“When a party who loses an arbitration award assume a never-say-die attitude and drags the dispute through the court system without an objectively reasonable belief it will prevail, the promise of arbitration is broken.” — 10th Circuit Court in Lewis v. Circuit City, Stores, Inc. reported at 500 F.3d 1140, 1153 (10th Cir. 2007)
Ideally, arbitration should be followed in its true essence which means that arbitrators should decide the dispute without the need for the matter to be taken to the court. This would ensure that the advantages of arbitration are availed by the parties such as faster resolution of disputes and confidentiality of the proceedings.

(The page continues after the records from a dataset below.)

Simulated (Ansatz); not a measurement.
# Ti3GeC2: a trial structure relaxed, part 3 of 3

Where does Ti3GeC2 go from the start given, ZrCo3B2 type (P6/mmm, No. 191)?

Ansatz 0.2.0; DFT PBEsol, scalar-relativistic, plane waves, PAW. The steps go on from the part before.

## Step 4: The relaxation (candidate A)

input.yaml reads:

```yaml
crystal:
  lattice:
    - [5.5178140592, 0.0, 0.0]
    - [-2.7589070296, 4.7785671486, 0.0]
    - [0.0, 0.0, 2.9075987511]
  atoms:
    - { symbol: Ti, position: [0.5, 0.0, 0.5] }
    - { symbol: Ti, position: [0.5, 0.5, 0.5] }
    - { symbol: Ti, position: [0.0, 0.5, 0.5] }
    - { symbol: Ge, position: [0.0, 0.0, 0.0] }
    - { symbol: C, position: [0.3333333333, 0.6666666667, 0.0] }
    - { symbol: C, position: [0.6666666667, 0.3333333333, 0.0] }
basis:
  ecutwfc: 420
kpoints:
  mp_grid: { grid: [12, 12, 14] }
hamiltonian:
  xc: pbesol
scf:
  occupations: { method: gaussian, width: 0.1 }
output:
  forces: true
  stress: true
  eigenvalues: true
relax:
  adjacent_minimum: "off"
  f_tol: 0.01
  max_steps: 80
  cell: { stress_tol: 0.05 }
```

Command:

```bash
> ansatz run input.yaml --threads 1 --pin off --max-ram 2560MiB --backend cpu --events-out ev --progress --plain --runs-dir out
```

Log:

Unfortunately, in practice, majority of the arbitration proceedings are ultimately taken to the court at various stages of arbitration. Thus, arbitration has become a first step to litigation instead of a separate dispute-resolution mechanism altogether.
There are a range of tactics employed to get a ‘second bite at the apple’ by the defendant. One of the most common ones is to challenge arbitration at the commencement stage which means that only one party participates in the arbitration while the other party takes the matter to the court. Such lack of participation is sometimes justified owing to the lack of jurisdiction of the arbitrator.
However, majority of times, the defendant deliberately avoids participation for a plenty of reasons. Other tactics used by the defendant are to challenge the authority of the arbitrators and to request for their replacement.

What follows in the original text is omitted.